"Common Stocks and Uncommon Profits
Reveals Philip Fisher's Fifteen

Stock Picking Criteria (And Ten 'Don'ts')
So You Can
Find Your Own Growth Stocks"

Philip Fisher in his book "Common Stocks and Uncommon Profits" explains that there are a shed-load of things that you can learn about a company that may not appear in their report and accounts.

He reckons it is possible to get the opinions of a wide spectrum of people that are connected with the company such as employees, ex-employees, customers, suppliers, salespeople, etc.

  • His technique, which he's dubbed "scuttlebutt", appears to be time-consuming and a lot of hard work.

  • Perhaps it worked in his day but we can't see how it could be employed in today's environment. 

  • However, what we particularly liked about his book was his 15 Stock Picking Criteria.

"Fisher's 15 Share Picking Criteria"

'Philip Fisher reckoned that an outstanding company should give positive answers to just about all of the 15 questions. 

We'd best reveal the 15 questions then, so you can judge for yourself:

1.  Does the company currently have the potential of several years of growth?

2.  Is the company likely to produce new products and processes in the future?

3.  Is the company research and development department effective, given the company's size?

4.  Does the company have an above average sales organisation?

5.  Does the company have a worthwhile profit margin?

6.  What is the company doing to maintain or improve profit margins?

7.  Does the company have outstanding labour and personnel relations?

8.  Does the company have outstanding executive relations?

9.  Does the company have depth to its management?

10.  How good are the company's cost analysis and accounting controls?

11.  Are there any other aspects of the business that might give an investor important clues as to how outstanding the company may be in relation to its competitors?

12.  Is the company short termist or long termist?

13.  Will there be equity financing in the near future that will damage the shareholders' interests?

14.  Do managers talk freely to investors when all is well but clam up when there is trouble?

15.  Does the management have integrity?

There you go.

Philip Fisher's 15 question criteria for examining a company.

Quite frankly, the average investor may have difficulty in answering some of these.  But the majority are do-able.

We're also fans of his 'don'ts'.   We've called them 'No No's'. (just to be different).

"Fisher's 10 'No No's'"

Philip Fisher, in his time, was a well thought after investor.

He must have been to have been dubbed 'The Father of Growth Investing'.

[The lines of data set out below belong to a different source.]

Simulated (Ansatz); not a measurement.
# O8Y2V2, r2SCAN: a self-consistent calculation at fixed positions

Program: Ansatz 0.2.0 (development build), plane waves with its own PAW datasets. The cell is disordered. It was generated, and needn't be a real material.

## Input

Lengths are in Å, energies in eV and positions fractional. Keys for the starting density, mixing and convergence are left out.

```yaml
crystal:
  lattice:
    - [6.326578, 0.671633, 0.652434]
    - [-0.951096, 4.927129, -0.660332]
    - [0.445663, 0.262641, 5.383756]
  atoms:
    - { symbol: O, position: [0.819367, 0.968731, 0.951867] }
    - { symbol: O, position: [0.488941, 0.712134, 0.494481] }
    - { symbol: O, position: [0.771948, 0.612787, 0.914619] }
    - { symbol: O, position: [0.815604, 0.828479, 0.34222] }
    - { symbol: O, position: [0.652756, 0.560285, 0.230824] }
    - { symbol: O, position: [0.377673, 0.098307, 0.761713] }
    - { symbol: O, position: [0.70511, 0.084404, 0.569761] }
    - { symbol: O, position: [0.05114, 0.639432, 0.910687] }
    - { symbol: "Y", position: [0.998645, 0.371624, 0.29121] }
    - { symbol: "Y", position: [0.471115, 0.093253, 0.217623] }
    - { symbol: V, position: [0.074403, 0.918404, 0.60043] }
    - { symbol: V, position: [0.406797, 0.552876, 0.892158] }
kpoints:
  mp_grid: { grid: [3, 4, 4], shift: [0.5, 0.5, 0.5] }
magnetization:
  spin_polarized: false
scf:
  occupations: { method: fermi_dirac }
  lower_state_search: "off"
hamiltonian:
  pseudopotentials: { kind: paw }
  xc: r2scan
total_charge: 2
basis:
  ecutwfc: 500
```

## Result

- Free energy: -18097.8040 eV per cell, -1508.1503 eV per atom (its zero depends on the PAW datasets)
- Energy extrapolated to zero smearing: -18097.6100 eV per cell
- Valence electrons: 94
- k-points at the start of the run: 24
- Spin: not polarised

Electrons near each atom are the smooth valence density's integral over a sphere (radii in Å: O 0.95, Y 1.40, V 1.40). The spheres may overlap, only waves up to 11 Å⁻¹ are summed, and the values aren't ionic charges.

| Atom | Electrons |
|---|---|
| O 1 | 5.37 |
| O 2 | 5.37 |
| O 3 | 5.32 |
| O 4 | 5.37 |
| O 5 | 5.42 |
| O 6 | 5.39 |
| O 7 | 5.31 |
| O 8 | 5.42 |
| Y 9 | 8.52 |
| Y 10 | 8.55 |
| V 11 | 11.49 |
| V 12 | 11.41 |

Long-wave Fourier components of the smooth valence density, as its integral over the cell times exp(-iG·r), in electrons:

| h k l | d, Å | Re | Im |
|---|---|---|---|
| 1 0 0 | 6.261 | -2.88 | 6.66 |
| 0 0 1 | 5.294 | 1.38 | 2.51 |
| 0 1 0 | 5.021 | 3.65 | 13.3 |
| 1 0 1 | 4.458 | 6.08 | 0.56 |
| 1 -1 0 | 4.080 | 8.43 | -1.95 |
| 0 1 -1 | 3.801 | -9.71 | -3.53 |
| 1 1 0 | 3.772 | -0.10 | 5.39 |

But just as his 15 share picking criteria are highlighted as what to do, his equally important 10 things not to do also deserve some mention.  Here they are:

1.  Don't buy into promotional companies

2.  Don't ignore a good stock jus because it is traded 'over the counter'

3.  Don't buy a share just because you like the 'tone' of the annual report

4.  Don't assume that a high price at which a stock may be selling in relation to earnings is necessarily an indication that further growth in those earnings has largely been already discounted in the price

5.  Don't quibble over eights and quarters

6.  Don't over-stress diversification

7.  Don't be afraid to buy on a war scare

8.  Don't forget your Gilbert and Sullivan

9.  Don't fail to consider times as well as price in buying a true growth stock

10.  Don't follow the crowd

"Common Stocks and Uncommon Profits"

Common Stocks and Uncommon Profits by Philip A. Fisher

This book is oustanding for Fisher's 15share picking critria and his 10 'don'ts'

Warren Buffett has high regard for this publication when he is researching the markets for growth stocks. Buffett and Fisher share their conservatism when it comes to investing in shares.

Rules like: Rule #1 - don't lose money and Rule #2 - don't forget Rule #1.

You can get this book by clicking on the link below:

Common Stocks and Uncommon Profits and Other Writings (Wiley Investment Classics)

Conclusion

To be honest, if Warren Buffett hadn't raved about the writings of Philip Fisher we may not have read this book in its entirety.

We found it a little bit 'staccato.'

But we stuck with it and probably gleaned something from between its covers.  Although we had to read some of the chapters more than once.

Some of Fisher's share picking criteria we can make sense of.  As with some of his 'don'ts.'

We couldn't make any sense of his 'scuttlebutt' technique.  None at all.

To put it into another perspective, in the book's preface, written by Fisher's son, he states: "This book grows on you.  I know because it grew on me.  It took me about fifteen years to understand 'Common Stocks and Uncommon Profits' " 

He was only eight when he first read it.  But he went on to found a large investment management company and many other achievements in the financial sector.